Tetra’s crew can manage a ship for sure. But can they accomplish the tasks of a true pirate?
Well, while each member has a useful skill to offer, some are troubled by an equally disadvantageous quirk. Zuko may be an impeccable sentry — able to “read signs a mile off” — but admittedly, no one “understands what he says, so they rarely know what he’s seem.” Gonzo may be physically imposing, but “he cries at the drop of a hat.” Mako may be “the brains of the ship and the king of invention,” but he is also prone to forgetting the ship’s password.
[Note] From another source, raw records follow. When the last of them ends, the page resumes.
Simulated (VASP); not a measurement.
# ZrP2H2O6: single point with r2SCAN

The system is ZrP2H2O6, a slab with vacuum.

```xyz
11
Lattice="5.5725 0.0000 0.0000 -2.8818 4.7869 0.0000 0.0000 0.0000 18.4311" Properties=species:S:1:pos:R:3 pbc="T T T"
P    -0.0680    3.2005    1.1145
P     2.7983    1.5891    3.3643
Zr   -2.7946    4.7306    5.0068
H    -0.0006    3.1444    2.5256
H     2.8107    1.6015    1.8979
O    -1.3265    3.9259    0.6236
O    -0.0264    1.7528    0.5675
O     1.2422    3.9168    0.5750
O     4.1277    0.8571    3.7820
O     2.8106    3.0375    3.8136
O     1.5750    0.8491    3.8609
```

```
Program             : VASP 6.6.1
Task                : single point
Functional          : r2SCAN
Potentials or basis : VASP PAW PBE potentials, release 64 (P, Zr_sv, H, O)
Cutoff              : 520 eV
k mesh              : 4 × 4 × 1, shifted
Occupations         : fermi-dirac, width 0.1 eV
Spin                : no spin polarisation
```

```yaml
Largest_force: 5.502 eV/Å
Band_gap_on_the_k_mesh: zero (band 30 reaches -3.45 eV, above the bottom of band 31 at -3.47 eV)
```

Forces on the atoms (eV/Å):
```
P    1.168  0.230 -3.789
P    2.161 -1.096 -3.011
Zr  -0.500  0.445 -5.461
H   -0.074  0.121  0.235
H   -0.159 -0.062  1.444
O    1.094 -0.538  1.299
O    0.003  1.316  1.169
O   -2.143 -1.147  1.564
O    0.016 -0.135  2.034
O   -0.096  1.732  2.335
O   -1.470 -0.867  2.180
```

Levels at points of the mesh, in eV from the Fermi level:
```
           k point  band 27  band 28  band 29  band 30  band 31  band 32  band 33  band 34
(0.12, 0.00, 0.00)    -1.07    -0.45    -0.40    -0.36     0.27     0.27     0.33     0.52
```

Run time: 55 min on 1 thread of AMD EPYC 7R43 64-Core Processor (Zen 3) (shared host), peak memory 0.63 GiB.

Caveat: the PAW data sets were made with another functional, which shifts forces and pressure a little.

Inadequate communication, emotional instability, and forgetfulness don’t necessarily make for a competent pirate crew. And it’s not as if the sleep-prone Link adds any credibility the crew when he starts travelling with them either. Nudge and Senza seem to be the only qualified crew members on the ship, with notable skills in “decision making” and “persuasion,” respectively. But as much as they lift the crew’s rating, 33% effectiveness still makes for failing grade.
Luckily, the crew’s shortcomings are made up for by the efficacy of their youthful captain. Inheriting leadership from her mother, Tetra readily demands the loyalty and respect deserved of any pirate queen. “Savvy to the seas,” “pretty, brash, and brave,” Tetra ensures that her crew gets a job done, and done well. We see her lead a few successful infiltrations of Forsaken Fortress, we see her orchestrate a fruitful raid of Bomb-Master Cannon’s shop, and we can conclude that she’s maintained a profitable existence for her ship and crew over the years. And at every turn, Tetra doesn’t fail to dispense the sass and intimidation of only the most grizzled pirate masters. “So I bet you’re thinking it was foolhardy to ask pirates to pay such an outrageous price, huh? Yup. I bet you were,” she’ll sarcastically say as you lay tied up on the floor while your valuables are carried out the door.
Tetra’s crew, as a group of able-bodied men on a large vessel, definitely has the look of feared pirate unit, but there are some definite shortcomings holding them back. The individual members can function well enough as a nautical team, but their misgivings and ineptitudes may never make them truly great pirates, especially if they were on their own. If not for brilliant leadership of Tetra, this sorry crew would no doubt be at the bottom of the ocean right now. Just look at how useless they are without Tetra in Phantom Hourglass.
Pirate Rating: 3 out of 5.
The Piratians (Oracle of Ages & Oracle of Seasons)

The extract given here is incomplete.